Study: two spaces after a period makes reading easier


#1

Originally published at: https://boingboing.net/2018/05/07/study-two-spaces-after-a-peri.html


#2

It’d be really interesting to see what it did with a proportional font, since spaces tend to be much smaller in those. Two spaces would probably be equivalent to one space in mono or so, so will it give rise to four spacers? Personally I do one period and I spend the vast majority of my time in mono mode: emacs is a nice text editor :wink:


#3

Monospaced fonts are still used heavily by, for example, coders. Double spaced fixed width font is, IIRC, still even today the standard for submitting manuscripts to publishers. For which one should use two spaces after a period.

ETA: double spaced fixed width is indeed the standard for paper manuscripts. For electronic submissions, every publication has different rules, but they pretty much all want double spaced, 12 point font. Some want a specific proportional font, some want a monospaced font (I assume because they still print submissions out at some point in their process), others leave it up to the author.


#4

Put me down for team “It’s actually called a Full Stop.”


#5

It’s an aesthetic choice, not a moral one. I have always found readability SLIGHTLY improved by extra space, but not enough under normal circumstances to get up in arms about. I grew up with double spacing, like I grew up with nine planets, and so that is still the way that I tend to think. What irritates me though, is the blatant lie that double spaces date to monospaced fonts on typewriters. You can find plenty of printed works some that pre-date the typewriter which have a little bit of extra space after every period. Putting two entire spaces after the period was intended to imitate this, although it leads to a much broader gap between sentences. Indeed, I have always thought that in a perfect world, the period on the typewriter key should be offset to the left to give you a little bit of extra space without having to hit the spacebar twice.

It is interesting that the other big change in accepted text layout since I was a kid has not elicited this sort of crazy hate: Whether to indicate paragraphs by indenting the first line or skipping a line.


#6

I’m leaving a single space right now, just to piss off Joey.


#7

The signs in the XKCD cartoon would be more convincing as sentences (complete with punctuation) rather than noun clauses. When I was young, protest signs were about telling people what to do.

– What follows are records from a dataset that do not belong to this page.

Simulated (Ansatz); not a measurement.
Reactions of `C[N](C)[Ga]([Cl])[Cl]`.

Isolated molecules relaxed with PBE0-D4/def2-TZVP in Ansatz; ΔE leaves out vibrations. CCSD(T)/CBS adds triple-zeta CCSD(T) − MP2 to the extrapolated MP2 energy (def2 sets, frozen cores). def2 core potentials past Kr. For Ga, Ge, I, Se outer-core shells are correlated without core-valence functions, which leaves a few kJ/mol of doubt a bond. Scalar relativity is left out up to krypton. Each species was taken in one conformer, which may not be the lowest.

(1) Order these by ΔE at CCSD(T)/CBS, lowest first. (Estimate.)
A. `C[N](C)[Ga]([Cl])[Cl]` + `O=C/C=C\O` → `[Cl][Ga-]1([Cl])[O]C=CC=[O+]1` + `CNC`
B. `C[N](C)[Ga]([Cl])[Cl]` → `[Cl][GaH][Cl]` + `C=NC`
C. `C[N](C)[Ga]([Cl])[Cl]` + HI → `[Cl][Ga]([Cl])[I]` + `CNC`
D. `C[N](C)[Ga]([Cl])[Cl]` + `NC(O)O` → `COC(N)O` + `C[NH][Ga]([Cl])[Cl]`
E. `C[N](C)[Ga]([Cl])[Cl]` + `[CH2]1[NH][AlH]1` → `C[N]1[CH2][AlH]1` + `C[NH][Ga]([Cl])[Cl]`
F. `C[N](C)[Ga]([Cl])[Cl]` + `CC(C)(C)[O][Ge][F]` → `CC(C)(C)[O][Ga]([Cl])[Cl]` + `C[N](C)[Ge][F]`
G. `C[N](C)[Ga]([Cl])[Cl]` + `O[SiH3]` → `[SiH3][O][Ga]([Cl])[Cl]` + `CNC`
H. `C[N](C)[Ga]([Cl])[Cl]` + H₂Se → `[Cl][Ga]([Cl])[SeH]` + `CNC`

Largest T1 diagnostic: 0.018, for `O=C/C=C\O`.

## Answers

I do 90% of my writing in LaTeX, and the class file determines how much spacing to put between sentences, so I tend to revert with my early training, which is 80 characters per line and one line per card.


#8

Every submission guideline out there says indent. Skipping a line is only useful when you’re creating a single spaced document, which is verboten for submitting manuscripts of any type.


#9

Not surprised by the study at all. It had always seemed pretty obvious to me that double-spacing improves readability.


#10

Arg! Sucked into the debate. It seems obvious to me that double space is better in low contrast situations, like with monospaced fonts and single space is better in long bodies of text.

I have some older books that use triple space or double em. Hideous for reading.


#11

That is basically what variable width fonts do. But they do it in a way that when you write a domain name or decimal you aren’t putting unnecessary space in there.


#12

Well there’s your problem.


#13

That’s a great idea!


#14

When you write in LaTeX, Donald Knuth will interrogate the mind of your readers and automatically presents the text in the best form for each reader (where best is defined by DK and is unlikely to overlap with the conscious preference of said reader).

(I prefer to write in LaTeX, although I spend more time in Word these days)


#15

Like any normal person would.

His freedom fighter is their terrorist. You are a pervert.

Seriously, though, whether one or two spaces after a full stop is better almost entirely depends on the context, such as publication/document type, layout, line spacing, purpose, intended audience, and so on and on and on. Anyone who believes one or the other is always abnormal needs to find another religious war to satisfy their urges for such activity.


#16

For corporate work, it’s always one space. But for myself, it’s always two.

I’m a rebel that way.


#17

I read an article by a screenwriter once who pointed out that at “table reads”, actors frequently stumble over their lines when there’s only one space between sentences. Granted, this isn’t scientific and scripts are still printed with fixed pitch fonts, but it feels truthy. (I would link to the article, but I can no longer find it online.)

Anyway, the question is messed up. It shouldn’t be whether you have one space or two between sentences–nearly everyone agrees that two is too many. But is one enough? The question is whether the intersentence space should be the same size as the interword space. There’s a long typographic history of making intersentence spaces slightly wider than regular spaces, though that’s fading (and I, for one, really miss it).

Lastly, dropping the extra space can lead to ambiguity. These two lines mean slightly different things:

“Run!” I gasped.
“Run!”  I gasped.

The extra space in the second is the only way to distinguish them.


#18

Am I really the first to post this?


#19

I’m Fully Stopped, right now


#20

Much like people who flip their wig over which way the toilet paper unrolls, you hothouse flowers really must lead sheltered lives. WHO CARES!? Just be glad you have toilet paper at all, and just be glad you’re not typing on mimeograph carbon-paper thingies.